So yeah, I take “gun control” personally, whether it comes from prohibitionist Democrats who want them all, or from Republicans who pave the way to that end goal by offering concessions, like Trump did with his “bump stock” ban (paving the way for the current outrages on pistol braces, forced rest triggers, and the like, to ultimately include semiautos), or raising the purchase age to 21, or advocating the flat-out tyrannical  “Take the guns first, go through due process second.”

If you’re for any of those things, or don’t want them even questioned, we’re not on the same side, and I’ll oppose you right along with gun-grabbers demanding the same things (always as “good first steps”). Had you actually read my piece, you’d have also seen I addressed your objection:

“Would you rather [insert Democrat gun-grabber here] were president instead? No, of course not. By the same token, we are not doing ourselves or those depending on us to stand for freedom any favors if we deliberately ignore Trump’s willful failures on guns. Because this is going to end one of two ways – strengthening his renewed bid for a return to the White House, or ending any chances of it. If he wins, we need to be able to collectively influence his 2A decisions and judicial appointments and get him to understand what the bad ones are before he makes them. If he loses, we need to be ready to do the same with whomever the Republicans nominate to carry the standard.”

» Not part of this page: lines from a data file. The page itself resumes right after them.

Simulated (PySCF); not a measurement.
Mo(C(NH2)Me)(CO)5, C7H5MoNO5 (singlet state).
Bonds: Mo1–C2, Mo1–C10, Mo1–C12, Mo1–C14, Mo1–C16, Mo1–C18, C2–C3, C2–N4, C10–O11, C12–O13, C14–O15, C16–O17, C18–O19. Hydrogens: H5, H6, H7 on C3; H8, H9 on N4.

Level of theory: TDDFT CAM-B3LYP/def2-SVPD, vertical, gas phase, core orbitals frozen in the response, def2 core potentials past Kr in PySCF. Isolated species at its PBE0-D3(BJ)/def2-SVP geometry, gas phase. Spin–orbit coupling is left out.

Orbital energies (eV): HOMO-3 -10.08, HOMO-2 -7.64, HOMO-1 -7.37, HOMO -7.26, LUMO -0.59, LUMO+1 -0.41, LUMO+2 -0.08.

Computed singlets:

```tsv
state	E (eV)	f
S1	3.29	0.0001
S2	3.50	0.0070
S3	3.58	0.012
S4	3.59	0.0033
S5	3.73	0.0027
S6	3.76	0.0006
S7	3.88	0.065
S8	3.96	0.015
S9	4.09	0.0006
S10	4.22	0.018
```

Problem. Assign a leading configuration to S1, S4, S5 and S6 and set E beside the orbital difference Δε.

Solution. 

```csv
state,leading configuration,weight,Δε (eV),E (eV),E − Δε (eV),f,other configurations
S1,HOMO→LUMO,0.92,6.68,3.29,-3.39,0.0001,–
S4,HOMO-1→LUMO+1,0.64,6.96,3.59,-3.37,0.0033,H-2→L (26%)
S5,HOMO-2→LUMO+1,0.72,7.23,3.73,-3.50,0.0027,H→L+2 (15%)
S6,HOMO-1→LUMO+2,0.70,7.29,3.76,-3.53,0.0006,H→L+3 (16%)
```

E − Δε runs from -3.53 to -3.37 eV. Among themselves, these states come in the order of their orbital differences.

Instead of doing that, taking the information provided and using it in a constructive way to try and effect some positive influence, you’ve chosen to be a sorehead about it. Such blind hostility to the truth reminds me of nothing so much as Hans Christian Andersen’s classic “The Emperor’s New Clothes,” where all the sycophants couldn’t gush hard enough about how magnificent they were, because no one dared state the obvious, that he was naked. You’d be mad at the boy who pointed it out.

You know what, Hartner? You can take the truth and use it, or you can further cut yourself off from it, continue to be willfully blind, become even more infuriated by my response, take your ball and go home, and hope I choke even harder. If that’s your choice, I don’t see where unbending defenders of the right to keep and bear arms will be losing all that much. Because the one thing you did not do was demonstrate that anything I claimed was not true.

Ruger SFAR

Thank you for a great review of the new SFAR. I'm very interested in getting one of the new small frame 308 ARs. After reading reading your review of the POF Rouge I thought it was the one, then I read your review of the Ruger SFAR. I do have one question, I read where you said the group sized increased as the temp of the barrel increased, can you give me an indication of the size of the change? How 'bad' was the impact on the group size? I'm a sub to Firearms News and look forward to every issue. Many thanks for the great articles. 
 
Ira Tabankin
Knoxville, TN

Read the complete review of the new Ruger SFAR here

Sasquatch Hunting

Do you think a .357 magnum would take down an 800- to 1,000-pound Sasquatch? 

F. Patterson, Healy, Alaska 

Firearms News Response

What an amazing question; it's truly one that's never crossed our minds before! Firstly, to anser this question, we will have to make many assumptions. Putting aside the entire debate to the existance of a real sasquatch, bigfoot, wood ape, etc., we have no confirmed reports of the true size and build of bigfoot. Based on various witness reports, it seems more likely that 500 pounds would be the max weight since they walk vertically on two legs. For comparison, a full-grown silverback gorilla weighs around 450 pounds, but they mostly walk on all four limbs. While there are, unfortunetly, more 1,000-pound humans than one would think possible, they are rarely capable of walking, let alone transversing hundreds of miles of dense forest in the American Northwest. 1,000 pounds is simply too much for walking effeciently on two legs, even if one was 7 feet tall. 500 pounds is still quite large, though, and an angry sasquatch would be at least as equally terrifing as an angry bear. 

To the matter of a .357 Magnum, we actually have a lot of ballistic data behind the cartridge. In ballistic gel, the .357 usually sees around 12- to 18 inches of penetration, and velocities range drastically based on barrel length and bullet weight. A snubby .357 with a lightweight bullet is right out against a sasquatch, but a 180-grain bullet out of a 6-inch barrel would certainly do you a lot better than strong words. Considering bears again, few bear-country hunters carry a backup gun in .357, though, let alone hunt a bear with it. It simply lacks the stopping power of a big-bore revolver like the .454 Casul or .475 Linbaugh, and even the 10mm Auto is carried more than a .357. So, would a .357 Magnum kill a sasquatch? As always, shot placement is key, and it's more than likely the .357 could kill bigfoot, but would it quickly stop a raging one? It seems a safer bet to side with similar defenses used on bears. Final answer: a heavy-bullet .357 Magnum out of a longer barrel would be better than nothing, but consider a larger cartridge if you need to stop a raging sasquatch.